Recently, there was a discussion about favorite romance authors. One of the authors whose name I recognized but had never read was Heather Graham. And no, I didn’t recognize it because of the other Heather Graham, I simply hadn’t found time to read anything she’d written. Having just finished Down in New Orleans, I have to say that I am definitely going to be finding more of her books to get me through the winter!
I will admit, I haven’t been one to jump on anything that strayed too far from standard contemporary romance. The description of this book intrigued me, so I figured it was worth a shot. I had no clue what I was in for!

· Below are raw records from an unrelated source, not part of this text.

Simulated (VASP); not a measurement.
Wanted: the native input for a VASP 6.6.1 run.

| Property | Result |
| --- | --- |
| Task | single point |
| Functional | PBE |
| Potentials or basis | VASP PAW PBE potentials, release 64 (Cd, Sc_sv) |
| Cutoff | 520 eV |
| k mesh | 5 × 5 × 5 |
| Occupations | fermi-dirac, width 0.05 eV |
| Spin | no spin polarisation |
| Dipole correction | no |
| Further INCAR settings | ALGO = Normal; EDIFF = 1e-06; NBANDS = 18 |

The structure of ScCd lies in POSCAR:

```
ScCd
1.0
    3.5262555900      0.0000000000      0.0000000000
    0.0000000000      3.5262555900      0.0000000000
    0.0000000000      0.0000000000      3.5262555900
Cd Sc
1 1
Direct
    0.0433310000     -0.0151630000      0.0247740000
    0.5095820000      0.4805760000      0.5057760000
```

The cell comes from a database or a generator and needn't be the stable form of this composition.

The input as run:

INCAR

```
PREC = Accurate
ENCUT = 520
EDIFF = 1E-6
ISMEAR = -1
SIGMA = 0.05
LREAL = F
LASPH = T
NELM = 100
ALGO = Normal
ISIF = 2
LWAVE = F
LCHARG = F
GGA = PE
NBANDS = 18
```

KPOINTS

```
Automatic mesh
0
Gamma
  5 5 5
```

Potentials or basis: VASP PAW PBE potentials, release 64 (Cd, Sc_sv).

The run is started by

One problem I have with a lot of mystery novels is they are too choreographed. You know what’s going to happen long before it does and then you’re left wondering what was so big about the result. Too many times, you’re introduced to the killer in a way that makes you hate them and know that they’re the one who did it. I thought I had it figured out about four different times. I was wrong four different times.
The reason I never started reading suspense romance was I didn’t see how the two could fit together without feeling cheated on one plot or the other. While I’m not sure that Mark and Ann would have felt the sparks they felt given the circumstances, it’s what made them work as a couple. There was a great tension between them. She didn’t want him flaunting his authority and telling her what to do. He was falling for her and that caused problems for him professionally. It was a good back and forth between the two.
Given the shared history between Jon and Mark, as well as the murder investigation, the conflict between these two characters is one of the few low points of the book. I can’t imagine that with everything they’ve shared, combined with the fact that Mark is trying to put Jon behind bars, that they would have almost no bad blod between them.
Heather Graham also did a good job sprinkling hints throughout the book regarding why Gina wasn’t just another murder victim. I’ll admit, that was another jaw popper for me when it continued to unravel, right up to the end of the book. I suppose that her character was developed enough, seeing as she was a dead woman from page one, but it would have been nice to learn more about why those who loved her did, even when it meant looking past her multiple lovers and prostitution.
This one is definitely going into the “read it again” pile!